Looking at the numbers, do you think that the sum of 1390 calls is reasonable given your test scenario? Does this value loosely correspond to the number of file-system operations issued? Or are we observing an unreasonable split of transactions into tiny operations due to the limits of one of the involved I/O buffers (e.g., at the file-system-session client, or block-session client)?

ttcoder commented 2 years ago

Ok I think this one might be solved now that I upgraded to 22.02 indeed (also applied the https://github.com/genodelabs/genode/commit/fd9648f9192dbe24552a69f02d95cc4f3f78845f patch to be apples to apples, but after adding some tracing I see the try's catch() is almost never exercised anyway).

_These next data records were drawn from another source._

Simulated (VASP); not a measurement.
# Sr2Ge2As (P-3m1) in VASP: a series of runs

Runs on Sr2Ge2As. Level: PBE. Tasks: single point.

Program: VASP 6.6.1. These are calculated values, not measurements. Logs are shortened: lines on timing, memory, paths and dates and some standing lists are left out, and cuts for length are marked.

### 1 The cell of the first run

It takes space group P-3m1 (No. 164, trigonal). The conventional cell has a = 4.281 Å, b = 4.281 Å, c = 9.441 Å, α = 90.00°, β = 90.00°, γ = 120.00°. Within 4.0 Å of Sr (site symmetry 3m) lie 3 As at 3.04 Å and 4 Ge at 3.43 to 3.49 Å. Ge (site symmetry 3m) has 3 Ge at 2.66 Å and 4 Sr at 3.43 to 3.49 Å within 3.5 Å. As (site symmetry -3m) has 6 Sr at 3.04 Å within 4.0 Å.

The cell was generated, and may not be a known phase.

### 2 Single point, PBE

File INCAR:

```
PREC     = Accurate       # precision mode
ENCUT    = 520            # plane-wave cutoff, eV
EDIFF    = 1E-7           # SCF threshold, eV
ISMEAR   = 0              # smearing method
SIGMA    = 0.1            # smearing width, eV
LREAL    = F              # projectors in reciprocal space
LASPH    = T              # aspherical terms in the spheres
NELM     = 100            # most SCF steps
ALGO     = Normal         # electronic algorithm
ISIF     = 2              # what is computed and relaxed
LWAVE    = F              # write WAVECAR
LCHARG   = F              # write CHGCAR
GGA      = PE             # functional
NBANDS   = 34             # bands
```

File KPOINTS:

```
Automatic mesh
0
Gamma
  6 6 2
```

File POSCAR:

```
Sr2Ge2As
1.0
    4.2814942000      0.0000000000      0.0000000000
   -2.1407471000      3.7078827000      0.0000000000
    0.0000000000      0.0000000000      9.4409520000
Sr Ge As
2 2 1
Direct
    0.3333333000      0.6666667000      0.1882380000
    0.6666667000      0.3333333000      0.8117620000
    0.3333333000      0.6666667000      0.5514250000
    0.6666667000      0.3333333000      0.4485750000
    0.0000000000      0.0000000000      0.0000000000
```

Tried on bare metal (T530), with my real-world jamfiles (that configure <block> with 256 cache blocks instead of the default one) and despite the high TSC counts, it takes just a few seconds (in most cases) for BFilePanel to display the file listing. That's without the patch from #4603 ! Impressive improvement already, compared to the same real-world testing with 21.08. So indeed the TSC count does not map to speed, in and of itself. Will also have to include 'top' to my scenarios, hopefully soon.

However the ugprade to 22.02 brings a couple new problems, but I suspect they will be solved with further upgrades, to 22.05 and 22.08 :

For usb_host, I get a few errors like this:

/GenCharlie/nimble_TMP_XPND/_d_hog_gcc10/genode/contrib/linux-b00fd4b8dc40ca35d3a9f8f27bfd7ec8c671bd4b/src/linux/include/linux/page-flags-layout.h:6:10: fatal error: generated/bounds.h: No such file or directory
    6 | #include <generated/bounds.h>

EDIT: I suspect the dde/linux process might be using (and assuming the existence of) linux headers outside of the contrib/ directory. I'm building on Haiku, hence no linux header files. Will try to confirm and file a ticket (in case it's of interest, even to those who build in the normal linux environement?)

Might come back and close this ticket in the not-too-distant future.

ttcoder commented 1 year ago

So there was some remaining slowness, but turns out it had nothing to do with Genode!

The multi-seconds delay on file ops was due to a runaway thread, executing my quick and dirty implementation of Hai-OS semaphores (namely, acquire_sem() was spending most of its time busy-looping in a while( error == EAGAIN ) loop). So the issue was not being IO-bound, but CPU-bound, due to a "CPU hog" slowing everything down. Norman : I should have followed your advice sooner, regarding launching "top" ! When I finally did, last week, saw "pthread.3" hogging 85% of CPU in Qemu, activated pthread verbosity to understand which thread that was, and zero'ed in on acquire_sem() fairly quickly. The BFilePanel class works great now. When I double-click a directory to drill down, it now takes less than a second for the folder to start listing its contents, versus 5-10 before. Any remaining optimization to be done is now far down my todo-list, instead of top priority. I'm a happy camper.

Closing.

nfeske commented 1 year ago

Thanks a lot for updating and closing the issue. It is always relieving when a mystery like this is solved.